Homegrown fare takes root, buyers get picky

Germany

A rare sense of Teutonic optimism is in the air after cinemas posted solid gains this year following a dismal 2005, thanks in part to another strong run for homegrown fare.

German pics grabbed a 20% market share in the first six months when overall revenues rose 9% to E384 million ($485 million), the best first half for German films since 1997. Two German hits, Constantin’s “Perfume — The Story of a Murderer” and then Kinowelt’s World Cup soccer documentary “Deutschland: Ein Sommermaerchen” (Germany: A Summer’s Fairytale), have sparkled since then in the second half, topping B.O. charts for the last month.

The growing demand for homegrown fare has further narrowed the window for buyers, making them pickier when it comes to theatrical and, especially, TV acquisitions. There were 92 German releases in the first half, 23 more than in 2005.

“German viewers have become more selective about what they’ll watch,” says Daniel Guckau, senior VP, acquisitions, at Kinowelt. “There are still the few ‘must-see’ films, but others just behind that once did well aren’t working anymore. People are saving their money and waiting for the video,” he adds, citing Michael Douglas-starrer “The Sentinel” as fallling short of Kinowelt’s expectations.

Constantin topper Fred Kogel agrees it’s getting tougher to find slots for non-local pics in Germany, especially in TV.

“Germans like to watch German films,” Kogel says, noting that private webs Sat-1 and Pro-7 are the primary takers of international product, while pubcasters ARD and ZDF favor almost exclusively German-made productions. “In part it’s because the quality of homemade films has risen to such high levels in recent years. Also, a lot of people would rather see something about an issue that’s in their world or just around the corner from their way of thinking rather than something coming at them from a faraway place like the South Bronx, for example.”

Constantin is Germany’s top indie distrib, with an 8.6% market share through the first three quarters. Its production “Perfume” has passed the $30 million mark at home.

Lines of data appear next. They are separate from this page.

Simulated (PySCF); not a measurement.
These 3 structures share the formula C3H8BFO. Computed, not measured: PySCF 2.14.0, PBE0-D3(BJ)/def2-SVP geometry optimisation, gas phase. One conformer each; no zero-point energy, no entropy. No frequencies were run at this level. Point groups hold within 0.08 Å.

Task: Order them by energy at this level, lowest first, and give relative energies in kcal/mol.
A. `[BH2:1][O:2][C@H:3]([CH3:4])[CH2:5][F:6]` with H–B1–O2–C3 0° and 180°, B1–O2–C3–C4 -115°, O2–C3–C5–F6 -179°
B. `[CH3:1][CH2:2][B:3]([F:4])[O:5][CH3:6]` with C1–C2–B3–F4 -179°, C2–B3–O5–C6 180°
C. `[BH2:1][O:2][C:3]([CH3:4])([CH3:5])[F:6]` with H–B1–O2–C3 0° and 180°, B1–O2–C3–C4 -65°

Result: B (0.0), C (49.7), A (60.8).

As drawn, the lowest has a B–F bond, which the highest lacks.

Tobis runs in second place with 4.1%, followed by Kinowelt at 3.3% and Prokino fourth at 2.2%.

Prokino topper Ira von Gienanth notes, “You can bring more dramas and complex films to Germany now; before only comedies seemed to work. Especially the 30-and-older crowds are coming back to the theater, and they want more real films, more European stories and less Hollywood confection, less fantasy.”